SUMMARY OF THE INVENTION
Main object of the invention is to provide an alternative push button
switch having scissors-type arm members.
The improvement is characterized in that the lower end of a second shaft,
which slidably rotatably engages in a corresponding bearing portion on the
baseplate, does not get in contact with the main flat surface of the
baseplate during its movement. Therefore, dimension tolerance in only one
direction of the second shaft needs to be considered.
Other objects and advantages of the invention will be apparent from the
following detailed descriptions of the invention together with the
appended drawings.
BRIEF DESCRIPTION OF THE DRAWINGS
FIG. 1 shows the exploded view of the push button switch of the invention.

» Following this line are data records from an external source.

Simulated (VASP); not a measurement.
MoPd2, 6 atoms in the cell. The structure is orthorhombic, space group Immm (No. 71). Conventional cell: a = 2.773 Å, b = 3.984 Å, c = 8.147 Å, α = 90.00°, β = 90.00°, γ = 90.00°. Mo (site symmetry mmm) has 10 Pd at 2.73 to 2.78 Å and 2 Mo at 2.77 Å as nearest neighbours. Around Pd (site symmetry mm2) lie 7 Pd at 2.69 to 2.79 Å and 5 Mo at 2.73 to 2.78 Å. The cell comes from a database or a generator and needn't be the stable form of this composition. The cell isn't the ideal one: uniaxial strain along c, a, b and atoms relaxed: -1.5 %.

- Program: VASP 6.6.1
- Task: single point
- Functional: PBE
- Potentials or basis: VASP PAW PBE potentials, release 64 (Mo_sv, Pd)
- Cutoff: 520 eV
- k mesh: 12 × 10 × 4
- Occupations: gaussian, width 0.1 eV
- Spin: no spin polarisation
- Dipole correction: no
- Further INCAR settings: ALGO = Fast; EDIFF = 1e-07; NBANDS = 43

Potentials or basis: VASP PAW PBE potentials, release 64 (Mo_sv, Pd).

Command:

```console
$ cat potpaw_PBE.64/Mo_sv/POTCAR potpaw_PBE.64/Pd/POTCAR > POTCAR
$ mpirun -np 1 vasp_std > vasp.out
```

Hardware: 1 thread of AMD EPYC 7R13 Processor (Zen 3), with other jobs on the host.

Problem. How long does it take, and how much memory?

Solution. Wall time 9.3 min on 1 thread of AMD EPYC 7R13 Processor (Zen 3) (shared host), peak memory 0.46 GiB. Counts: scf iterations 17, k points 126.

FIG. 2 shows the perspective view of the first embodiment of a key cap of
the invention.
FIG. 3 shows the details of a. the first embodiment of first arm element 19
disclosed in FIG. 2.
FIG. 4 shows the details of a second arm element 17 used with the first arm
element 19 disclosed in FIG. 3 to form a scissors-like plunger.
FIG. 5 shows a sectional view of the push button switch in assembly form
having the first embodiment of the key cap 11, the first embodiment of the
first arm element 19, the corresponding second arm element 17 and a
baseplate 18.
FIG. 6 shows a sectional view of the push button switch in assembly form
having a second embodiment of a key cap 21, a first embodiment of a first
arm element 29, the corresponding second arm element 27 and the
corresponding baseplate 28.
FIG. 7(a) illustrates the second embodiment of the first arm element of the
invention.
FIG. 7(b) illustrates a second arm element used with the first arm element
disclosed in FIG. 7(a) to form a scissors-like plunger.
FIGS. 8A-8D illustrate the operation of a scissors-like plunger constructed
from the arm elements shown in FIG. 7(a) and FIG. 7(b).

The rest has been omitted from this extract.